Jul 27, 2011 16:24
Oh crikey. Sometimes I do these completely un-juli-like things. The unjuliness = life unrulyness. (!!!)
I'm still up in the air about Austin VS South Korea. I feel like I would be dumb and dumb not to go to South Korea. I'm pretty sure in my heart and in my head that I am going.
I sorta feel like I have made a huge mess out of Austin. I know how to make a mess like nobody's business. Let's reflect on the positive, shall we? I am doing really good in school. (minus all the not-going I have done.) I am training for my city job next week. I have met a lot of people. I have fun.
The negative? I have seemed to have dropped the ball on a couple of things. Such as going to school. And finding a place to rent for August. And calling people back that I don't want to call back so I will never end up calling back. and blowing people off. I blow people off like it's my job. and by people, mostly I mean dudes. That's probably my one realllllly bad habit. I don't even like myself very much as a result. But I think, when I give a dude my number and he says he'll call and doesn't, I don't beat myself up over it. I can hardly stand to care. And I wouldn't ever leave 2 messages being like, 'call me back. call me back.' I probably wouldn't even call twice. Arn't there rules about this sort of thing? And how come these guys don't know these rules? I thought everyone knew not to act deseperate. even if you really are desperate. You don't act it.

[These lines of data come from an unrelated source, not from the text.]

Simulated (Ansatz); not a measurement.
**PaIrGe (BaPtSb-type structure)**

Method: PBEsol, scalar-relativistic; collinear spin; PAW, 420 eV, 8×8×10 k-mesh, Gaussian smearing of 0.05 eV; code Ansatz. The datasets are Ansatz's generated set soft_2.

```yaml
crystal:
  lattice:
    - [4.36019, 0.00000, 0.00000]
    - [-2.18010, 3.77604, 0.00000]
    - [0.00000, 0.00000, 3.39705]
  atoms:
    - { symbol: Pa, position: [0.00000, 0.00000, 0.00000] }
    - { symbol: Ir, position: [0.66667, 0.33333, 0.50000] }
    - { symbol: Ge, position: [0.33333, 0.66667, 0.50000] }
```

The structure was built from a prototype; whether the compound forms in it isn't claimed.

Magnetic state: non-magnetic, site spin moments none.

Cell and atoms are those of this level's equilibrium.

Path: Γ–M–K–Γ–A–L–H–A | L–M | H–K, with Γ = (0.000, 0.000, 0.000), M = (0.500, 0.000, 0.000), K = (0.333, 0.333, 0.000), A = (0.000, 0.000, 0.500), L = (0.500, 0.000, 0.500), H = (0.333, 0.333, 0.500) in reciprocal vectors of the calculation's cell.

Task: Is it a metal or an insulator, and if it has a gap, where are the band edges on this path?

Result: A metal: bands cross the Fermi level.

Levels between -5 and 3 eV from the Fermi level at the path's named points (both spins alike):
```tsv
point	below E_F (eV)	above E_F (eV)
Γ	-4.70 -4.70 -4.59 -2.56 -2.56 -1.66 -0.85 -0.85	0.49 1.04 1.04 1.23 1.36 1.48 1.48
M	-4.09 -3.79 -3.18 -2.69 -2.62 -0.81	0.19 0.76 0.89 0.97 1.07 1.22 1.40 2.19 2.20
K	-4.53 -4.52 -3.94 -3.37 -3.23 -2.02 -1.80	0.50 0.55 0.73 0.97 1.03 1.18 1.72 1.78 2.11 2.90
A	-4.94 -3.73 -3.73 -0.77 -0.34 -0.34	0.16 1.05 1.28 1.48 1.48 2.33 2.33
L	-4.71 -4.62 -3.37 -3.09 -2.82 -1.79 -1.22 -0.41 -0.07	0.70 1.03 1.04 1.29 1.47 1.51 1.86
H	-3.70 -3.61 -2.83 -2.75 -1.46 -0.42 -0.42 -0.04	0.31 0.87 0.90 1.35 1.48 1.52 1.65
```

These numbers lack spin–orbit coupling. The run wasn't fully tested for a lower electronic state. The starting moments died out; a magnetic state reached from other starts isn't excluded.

Anyways. I went salsa dancing last night. And I went to a party at someones house who I didn't know. So I took that oppertunity to eat their birthday cake. You know how I love birthday cake. Also things that are free, I love those just as well. It was sortof boring, but apparently there were rockstars there, from some band that was touring through Austin. But instead of making drunk talk to emo-hair boys, I ate cake. And then Taco Bell. Which actually I hate.
I ended up going out with Sidney the Salsa dancer. I know this sounds pretty horrible, but I don't see what he sees in me. And while I'm not one to toot toot toot my own horn, I'm also not one to feel like this. He's like the blackest black person I know. His closet if full of shoes that after he wears, he puts back in the original box. And he's the strong/silent type. Which as it turns out, isn't so much my type. He's a professional dancer. but also a rapper/producer. and he's smooth. and honestly handsome. (how often do I say handsome? please.) and he just called and left a message on my cell phone. and I guess the race card is always on the table. I don't know.
In more humorous news, as I was waiting for the bus this afternoon, an older guy pulls up to me in his minivan and asks if I need a lift somewhere. and I'm thinking, 'well duh. I'm standing under a bus stop sign.' but I am saying 'haha. no. That's cool.' and I need to think about looking as mean as I am.
Dude. this post is everywhere. I'm everwhere today.